For weeks, the issue at the border has engulfed the Trump White House in controversy. Illegal alien families are being separated. It’s not a new policy; Obama did it. We’re enforcing federal immigration laws. That’s one of the reasons why Donald Trump was elected president of the United States. Yet, in recent days, we’ve been bombarded with images of immigrant families being split up. So, Trump decided to sign an executive order last week to stop this action at the border. The problem is that keeping these families together upon detention means there’s not enough room to house them. It’s slowly killing the zero tolerance border initiative Trump has enacted and will bring about the return of catch and release for illegal aliens. Not good.
Last night, a federal judge is ordering family separation at the border to end immediately, with migrant families already split up to be reunited as soon as possible (via NBC News):
BREAKING: Judge in California orders US to reunite families separated at border within 30 days, sooner for children under 5.— AP Politics (@AP_Politics) June 27, 2018
U.S. District Court Judge Dana Sabraw issued a preliminary injunction in a lawsuit filed by an anonymous woman from the Democratic Republic of Congo and backed by the American Civil Liberties Union, which pursued it as a class action as U.S. authorities began a "zero tolerance" policy in early May.
President Donald Trump issued an executive order to end the family separations last Wednesday, but the government has yet to reunite about 2,000 children with their parents.
The injunction orders immigration agents to:
Stop separating parents and children without an objective finding that a parent is unfit.
Reunify families with children under age 5 within 14 days.
Reunify families with children 5 years old and older within 30 days.
Let parents speak with their children by telephone within 10 days.

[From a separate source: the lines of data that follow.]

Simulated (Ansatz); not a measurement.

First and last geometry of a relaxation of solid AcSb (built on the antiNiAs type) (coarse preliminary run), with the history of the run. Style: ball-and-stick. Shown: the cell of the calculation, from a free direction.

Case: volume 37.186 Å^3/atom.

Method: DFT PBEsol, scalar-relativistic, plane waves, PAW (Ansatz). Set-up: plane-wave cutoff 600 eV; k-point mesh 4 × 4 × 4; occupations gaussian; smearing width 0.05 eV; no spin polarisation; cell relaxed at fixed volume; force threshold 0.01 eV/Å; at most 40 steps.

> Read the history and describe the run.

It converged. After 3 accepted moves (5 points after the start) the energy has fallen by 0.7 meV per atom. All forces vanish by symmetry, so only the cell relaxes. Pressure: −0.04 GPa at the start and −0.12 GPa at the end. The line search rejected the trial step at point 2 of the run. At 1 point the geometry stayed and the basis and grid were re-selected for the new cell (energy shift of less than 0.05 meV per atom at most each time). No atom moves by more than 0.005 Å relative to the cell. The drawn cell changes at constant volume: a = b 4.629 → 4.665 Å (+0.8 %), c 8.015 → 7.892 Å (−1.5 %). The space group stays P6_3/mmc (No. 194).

"The facts set forth before the court portray reactive governance — responses to address a chaotic circumstance of the government's own making," he wrote. "They belie measured and ordered governance, which is central to the concept of due process enshrined in our Constitution."
Sabraw, who was appointed to the district court by President George W. Bush, had said in earlier proceedings in the case that the government's policy "tears at the sacred bond between parent and child."
So, it was an order that pretty much said immigration authorities must follow...the president's executive order.